Malaise and remedy of binary boson-star initial data
Thomas Helfer, Ulrich Sperhake, Robin Croft, Miren Radia, Bo-Xuan Ge,, Eugene A. Lim

TL;DR
This paper investigates the limitations of using simple superpositions for initial data in boson-star collision simulations and proposes a modification to improve physical accuracy across various exotic compact objects.
Contribution
It identifies the unphysical artefacts caused by naive superposition of boson-star spacetimes and introduces a simple initial data modification to mitigate these issues.
Findings
Plain superposition leads to significant unphysical artefacts.
A simple modification improves the physical realism of initial data.
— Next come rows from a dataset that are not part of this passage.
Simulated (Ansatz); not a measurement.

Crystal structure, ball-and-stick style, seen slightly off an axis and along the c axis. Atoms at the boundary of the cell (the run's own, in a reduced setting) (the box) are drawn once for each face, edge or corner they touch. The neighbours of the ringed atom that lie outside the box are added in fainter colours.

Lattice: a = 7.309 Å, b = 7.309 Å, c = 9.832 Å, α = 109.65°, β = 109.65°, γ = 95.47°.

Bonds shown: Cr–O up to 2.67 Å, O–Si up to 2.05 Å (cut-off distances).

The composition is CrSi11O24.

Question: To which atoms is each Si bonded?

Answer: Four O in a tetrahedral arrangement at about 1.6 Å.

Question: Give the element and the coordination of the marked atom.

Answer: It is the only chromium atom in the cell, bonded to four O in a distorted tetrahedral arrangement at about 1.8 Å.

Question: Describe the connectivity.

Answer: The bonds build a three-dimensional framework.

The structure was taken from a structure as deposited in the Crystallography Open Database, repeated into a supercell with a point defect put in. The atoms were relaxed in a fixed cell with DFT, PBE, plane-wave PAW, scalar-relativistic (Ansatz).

The vulnerability is likely universal across exotic compact systems.
Abstract
Through numerical simulations of boson-star head-on collisions, we explore the quality of binary initial data obtained from the superposition of single-star spacetimes. Our results demonstrate that evolutions starting from a plain superposition of individual boosted boson-star spacetimes are vulnerable to significant unphysical artefacts. These difficulties can be overcome with a simple modification of the initial data suggested in [PRD 99 (2018) 044046] for collisions of oscillatons. While we specifically consider massive complex scalar field boson star models up to a 6th-order-polynomial potential, we argue that this vulnerability is universal and present in other kinds of exotic compact systems and hence needs to be addressed.